The Recovery Gap: Why GUI Agents Fail the Second Time

§1The success rate hides the only number that matters

Almost every GUI agent paper leads with a headline pass rate. The agent completed N% of tasks on OSWorld. The implicit claim is that a higher number means a more deployable agent. For a regulated buyer, a UK Local Authority automating a benefits-eligibility workflow, or an FCA-regulated firm running an agent across an internal claims console, that number tells you almost nothing useful. It tells you what happens when the world behaves. It says nothing about what happens when it does not.

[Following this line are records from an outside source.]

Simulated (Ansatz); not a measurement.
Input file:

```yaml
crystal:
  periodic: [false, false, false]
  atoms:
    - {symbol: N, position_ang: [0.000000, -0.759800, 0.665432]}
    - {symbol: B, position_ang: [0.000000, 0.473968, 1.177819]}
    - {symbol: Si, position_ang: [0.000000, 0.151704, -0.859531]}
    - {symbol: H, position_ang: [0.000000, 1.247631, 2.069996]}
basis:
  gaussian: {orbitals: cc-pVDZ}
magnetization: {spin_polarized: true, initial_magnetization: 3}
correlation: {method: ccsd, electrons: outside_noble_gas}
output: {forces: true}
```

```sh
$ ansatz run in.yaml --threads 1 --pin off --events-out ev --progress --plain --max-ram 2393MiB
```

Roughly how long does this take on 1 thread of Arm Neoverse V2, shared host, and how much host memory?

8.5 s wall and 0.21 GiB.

The work behind GUI-RobustEval and Robustness-driven Trajectory Synthesis (arXiv:2605.29447) makes the right move: it stops asking whether the agent can do the task once and starts asking whether it can recover when a step goes wrong. That reframing is the whole story. A pop-up appears that the agent did not expect. A button moves. A page loads slowly and the click lands on the wrong element. The interesting question is not whether the agent ever errs, because it always will. The question is what it does on the step after the error.

§2All-Pass@4 is a robustness metric wearing a benchmark's clothes

The metric to watch here is All-Pass@4: the agent has to succeed on all four runs of the same task, not just one. This is a deceptively sharp instrument. A single-shot pass rate rewards an agent that gets lucky once. All-Pass@4 punishes the agent that succeeds when conditions are clean and falls apart when they are not. The variance between those two numbers is, in effect, a measurement of how brittle the agent is. For anyone building agent infrastructure for compliance-bound work, that variance is the figure you should be putting in front of your risk committee.

Why does this matter at the substrate layer rather than the model layer? Because recovery is not a property the model has on its own. It is a property of the whole runtime: how errors are surfaced back to the agent, whether the agent can see that its last action did nothing, whether the environment gives it a clean signal of failure or a silent no-op. The paper's Robustness-driven Trajectory Synthesis works by generating training trajectories that deliberately include errors and recoveries, teaching the agent what a correction looks like. That is a model-side fix. But the deployment-side version of the same problem lands squarely on whoever runs the agent in production.

If your runtime cannot reliably tell the agent 'that click did nothing, the form did not submit', the agent cannot recover from a failure it cannot perceive. The synthesised recovery skill is wasted on a substrate that hides the error. So the paper's contribution is real, and the operational lesson sits one layer below where the paper operates.

§3What recovery looks like under audit

For a regulated buyer the recovery question is not abstract. Under the ICO's guidance on AI and data protection, you need to be able to explain a decision and demonstrate the process that produced it. An agent that fails silently, retries blindly, or carries a corrupted state forward is an agent whose decision trail you cannot reconstruct. Under FCA SS1/23 on model risk management, you are expected to understand a model's behaviour across the conditions it will actually meet, including degraded ones. A success rate measured under clean conditions does not satisfy that.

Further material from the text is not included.